A variety of wildflower seeds were planted this past weekend at the Rockcliff Farm trails and lakeside. A surprising number of wildflowers were still in bloom there and in the ditches alongside the road to the farm. Where the blue trail bends near the lake, Agalinis purpurea – Purple Gerardia, was blooming in large clusters, its small pink flowers dotting the slopes. This photo shows two blooms with little visitors/pollinators hiding in the depths of the flower.
Along the water’s edge were small colonies of one of the toughest plants at Falls Lake – Eryngium prostratum – Creeping Eryngo. It grows at the water’s edge, where it is battered by the waves generated by passing boats, dried and roasted by the sun when the water level drops, and submerged for days or weeks when the water level is too high. It responds by blooming 7 months of the year, from July to January. This plant is easy to miss – blooms are very small, about 1/4 in long, and the leaves are the size of a penny.

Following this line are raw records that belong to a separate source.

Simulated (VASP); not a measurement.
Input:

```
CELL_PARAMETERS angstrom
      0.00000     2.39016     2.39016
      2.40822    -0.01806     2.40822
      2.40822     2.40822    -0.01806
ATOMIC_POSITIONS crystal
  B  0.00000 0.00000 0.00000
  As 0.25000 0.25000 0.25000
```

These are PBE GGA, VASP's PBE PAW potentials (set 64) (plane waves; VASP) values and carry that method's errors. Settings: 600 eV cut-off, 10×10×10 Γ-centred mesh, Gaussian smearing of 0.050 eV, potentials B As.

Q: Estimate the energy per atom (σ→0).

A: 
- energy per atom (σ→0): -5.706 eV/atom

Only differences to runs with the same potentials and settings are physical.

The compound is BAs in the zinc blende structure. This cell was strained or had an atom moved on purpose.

Along the white trail from Soapstone Point to Zeagle’s Rock was the stump of a large tree which often plays host to a variety of wood fungi. This fall a huge Bracket Fungus, Ganoderma lucidum – called the Lingzi Mushroom, could be seen. Its bright red color and shiny surface made it easy to spot from the trail.
The road leading to Rockcliff Farm has been a great place year round to find wildflowers. These Late Purple Asters, Symphyotrichum patens, were still blooming brightly at the crest of the ditches.